Two weeks into the start of my second semester as a college student of the University of Georgia, I was raped. For months, I pretended that I was okay. I wanted to believe that I could deal with what happened on my own, but everything just became worse. I realized that the only way I could get better was to tell someone.
One of the first questions I was asked by my family when I told them was why hadn’t I reported what happened. The honest answer was that I was terrified. I was afraid that my friends would turn away from me, that my university would brush it under the rug, that the police would blame me, that his fraternity would come after me, but mostly I was afraid that I would be forever labeled as the girl who was raped. I just didn’t want to believe that my life was forever changed.

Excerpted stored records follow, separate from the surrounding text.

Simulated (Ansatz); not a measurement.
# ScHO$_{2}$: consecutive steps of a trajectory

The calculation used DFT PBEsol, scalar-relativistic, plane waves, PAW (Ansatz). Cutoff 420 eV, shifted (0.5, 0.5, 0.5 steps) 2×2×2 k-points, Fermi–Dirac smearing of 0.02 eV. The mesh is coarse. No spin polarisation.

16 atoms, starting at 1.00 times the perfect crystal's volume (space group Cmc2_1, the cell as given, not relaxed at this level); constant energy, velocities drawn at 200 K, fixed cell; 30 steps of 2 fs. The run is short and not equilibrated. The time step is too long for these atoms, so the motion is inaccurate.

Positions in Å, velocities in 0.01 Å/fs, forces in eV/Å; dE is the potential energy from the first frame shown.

When my sophomore year of college began, I started it with the hopes of putting what happened behind me. I thought I knew how to handle it… that is until my rapist showed up at one of my sorority’s date nights. I was at the venue with my date talking with friends when I looked over and saw him walking in with one of my sisters. He knew what he was doing when he agreed to be her date. He walked straight over to where I was and smiled at me. Until that moment, I hadn’t known what pure fear was. I sprinted to the bathroom and hyperventilated for about twenty minutes until I was finally able to pull myself together. After that experience, I knew that I had made the worst mistake of my life by not reporting it when I had the chance.
So now, almost two years after my rape occurred, I’m finally telling everyone. My purpose is to let others know that they are not alone. I never realized how many women and men were rape survivors until it happened to me. No one should be ashamed of what happened to them because we did nothing wrong. No matter what society tells us, we did not ask for this.
We are rape survivors and not rape victims because we will not be victimized. We are strong. When I was raped, there was a part of me that died and for the longest time I felt that death. I have realized that where that piece died, something even better and stronger is being born.
Do not be afraid to seek help. Do not be afraid to report. Stay strong and remember that you are not alone.